The University of California may be getting a different type of diversity next year—part of a drive to find new revenue sources.
At Wednesday’s Board of Regents meeting, UC President Richard Atkinson proposed hiking out-of-state tuition fees and expanding enrollment of out-of-state students to help pay the costs of California students whose education is subsidized by taxpayers.
Atkinson’s idea was one of many proposed to deal with $484 million in state funding cuts that have wiped out UC’s funding for in-state enrollment growth next year.
If approved, Atkinson’s proposal would put UC in line with other prestigious state university systems like those of Virginia and Michigan, which seek high out-of-state enrollment and charge those students “private school” fees.
According to Peterson’s College Guide, last year 11 percent of UC Berkeley undergraduate students were from outside California.
With recent fee hikes, they now pay around $19,000 in annual fees, nearly quadruple what California residents pay.
In contrast, out-of-state students at the University of Virginia last year paid $25,000 including room and board and comprised 28 percent of the student body, according to Peterson’s.
Other proposals to plug the state funding gap included cutting enrollment, freezing faculty pay, restricting community college transfers, laying off staff and raising student fees by $1,800—on top of a roughly $1,000 fee hike for resident undergraduates implemented this year.
The Regents considered the proposals Wednesday, but aren’t scheduled to take action until January.
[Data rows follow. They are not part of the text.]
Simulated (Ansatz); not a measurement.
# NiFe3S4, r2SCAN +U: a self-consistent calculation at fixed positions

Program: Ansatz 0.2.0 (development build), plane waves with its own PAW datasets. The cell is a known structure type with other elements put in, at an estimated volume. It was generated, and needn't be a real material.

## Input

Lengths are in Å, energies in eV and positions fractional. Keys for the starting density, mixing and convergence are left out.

Anu Joshi, executive vice president for the Associated Students of the University of California (ASUC), said Atkinson’s idea had promise.
“I think [the ASUC] would support it if it keeps state prices low,” she said.
Joshi said most of the regents were in agreement with students that ultimately lawmakers in Sacramento needed to stop targeting UC.
“The truth is no matter the proposal we need to convince the legislature to give us funds,” she said. “Not a single person said we shouldn’t use our power to lobby the legislature.”